Mosaic warfare, a peep into multi-domain battle space

There is a need to evaluate Mosaic Warfare and how it is going to affect the battle space and military strategy


Adeela Naureen/Umar Waqar October 17, 2020

The United States Defence Advanced Research Projects Agency (DARPA) is entrusted with the job of research in evolving warfare and concept development for future weapon systems. In the “Mosaic Warfare and Multi-Domain Battle” keynote and panel session at DARPA’s 60th anniversary symposium held in 2018, Dr Timothy Grayson, director of DARPA’s Strategic Technologies Office, explained the concept of Mosaic Warfare and its path to implementation.

Panellists including senior army, navy, and air force flag offers provided critical perspectives on the potential game-changing benefits and daunting challenges of Mosaic Warfare.

Dr Grayson stated that the US has enjoyed unparalleled and unchallenged dominance in military operations and wars in the past two decades; however this may change if the US does not adapt to new warfare concepts. The US military is thus beginning to recognise the value of distributed, joint, multi-domain war fighting capability and the need for system of systems approach.

The crux of the symposium is as follows.

The current weapon platforms and battlefield war machine is only better and bigger than the previous ones but cannot meet the challenges of multi-domain battle space. The new strategy focuses on using the system of systems to integrate battle space weapons in a different way.

There is a need to minimise the manual intervention and take help from computer-based automated systems, through machine to machine operability. The challenge is speed — there is a need to pivot from deliberate inertia to continuous speed in battle space, making ‘time’ a weapon. This helps in an automated OODA loop, an acronym for observe, orient, decide and act, so the military which can get into OODA loop of the adversary will have strategic and tactical advantage. This will need autonomy, sensors and high speed weapons and warrants speed in operational planning, execution of missions and repeating the cycle.

This has led to the concept of Mosaic Warfare, the system of systems at present is a well-knit jigsaw puzzle. It has artistic or conceptual placing and knitting of entities with different colours, sizes and complexions. This results in maintaining a mosaic where one part being lost won’t affect the entire structure. Creation of an autonomous system in different domains will address the issue of sense, decide and effect through decentralisation the battle to these autonomous systems, but still maintain a cohesion through mosaic warfare.

The emergence of Artificial Intelligence (AI) and its use in battle space allows military commanders to develop concepts for Mosaic Warfare. Human innovation, combined with AI will create its own tactics and strategy.

After discussing the contours of Mosaic Warfare, we need to highlight the contemporary concepts and weapons systems; Chinese and Russian development of weapon systems and new concepts of war fighting and strategy against US concept of net-centric warfare are important to analyse.

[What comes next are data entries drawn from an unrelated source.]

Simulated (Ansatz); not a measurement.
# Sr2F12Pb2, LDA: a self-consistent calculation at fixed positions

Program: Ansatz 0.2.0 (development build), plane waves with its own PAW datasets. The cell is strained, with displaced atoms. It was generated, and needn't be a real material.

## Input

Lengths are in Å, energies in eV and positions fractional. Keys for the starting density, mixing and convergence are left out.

Pravin Sawhney, in a recent article published in The Wire, states that with the arrival of new disruptive technologies, new war domains surfaced, and to remain relevant for real-time warfare, the kill-chain became complex and vulnerable. Complex because more war domains got added and vulnerable because there was more to be secured. By early 2000s, the People Liberation Army of China, fixated on the US military, identified six war domains, namely, land, air, sea, cyber, space, and electromagnetic spectrum management. The PLA’s ‘Informationised’ warfare was about building capabilities in these domains, especially new ones which were uncontested and uncongested. The pivot of this warfare was cyber capabilities which it has been honing since the turn of the century.

Once disruptive technologies like AI came into warfare by 2012, China’s 2015 military reforms took place. The singularly important issue which would transform the character of war, and went unnoticed in the Indian military was this:

Focus had shifted from domains and geography to time-sensitive mission-sets. Called the ‘Intelligentsised’ warfare, the PLA intends to fight this in the Western Theatre Command (WTC) against the Indian military. It would be ready for this by 2025. The US military, keeping pace with the PLA, calls this fusion or Mosaic Warfare.

Surely, if war happens, the PLA will pull back its border forces which are engaged with the Indian army. It would unleash its informationised warfare predicated on cyber, space and its projectile-centric strategy based around long-range ballistic and cruise missiles. Since the projectile-centric strategy depend upon kill-chains for command and control, the Indian military, unlike the US military, lacks capability to disrupt or destroy them.

PLA at present may not go to war, but it will prepare for intelligentsised war. For that, it needs information on enemy’s habitat, ecosystem, operational logistics, enhanced winter stocking, operational and tactical infrastructure vulnerabilities, deployment patterns, command and control, recalibration of weapons, training and everything on how the enemy proposes to fight under Airland Battle Doctrine.

The PLA will be in no hurry to disengage and will certainly not de-escalate or de-induct forces since it wants to observe the Indian military’s growing war preparedness through the winter months. Make no mistake, the PLA threat is permanent.

Coming back to Mosaic Warfare, the major challenge is the flow of battle space data. At present no military in the world has the capability to deliver all available data to all entities operating in the battle space e.g. the data on an F35 superjet may not be available to a ground-based rocket launcher commander or a submarine-based platform in the sea and vice versa. This restriction is based on the good old principle of ‘need to know basis’, where a groundforce commander may not have much utility of looking through the data available with a pilot in a fighter jet, and since it takes time to sift through useful intelligence and utilise it, there was no need felt to develop multi-domain battle space systems. However, this is going to change.

Mosaic warfare will result into development of weapons and platforms suited for multi-dimensional missions, duly supported by AI tools, and will need an innovated and agile soldier and officer cadre that delivers the goods in the entire spectrum of battle space.

There are few challenges to Mosaic Warfare, though.

How does it deal with asymmetric warfare? Example of US and combined might of Nato being applied through the most modern net-centric warfare in Afghanistan is a case in point, where the opposing side, the Taliban, was poorly equipped but maintained a high spirit to dilute the force potential of US-Nato in ‘time’ rather than physical space.

Can the new concept deal with emerging hypersonic weapon systems of China and Russia, where strategic and operational platforms like aircraft carriers become sitting ducks?

Since the current net-centric warfare by the US and her Western allies was applied against developing nations and actors in Iraq, Libya and Afghanistan, how will Mosaic Warfare become a viable concept against modern and strong militaries of China and Russia who have developed their own concepts and weapon systems to gain ascendency of the battle space?

To conclude, warfare keeps evolving and Pakistan is no exception. There is a need to evaluate the concept of Mosaic Warfare and how it is going to affect the battle space as well as future military strategy.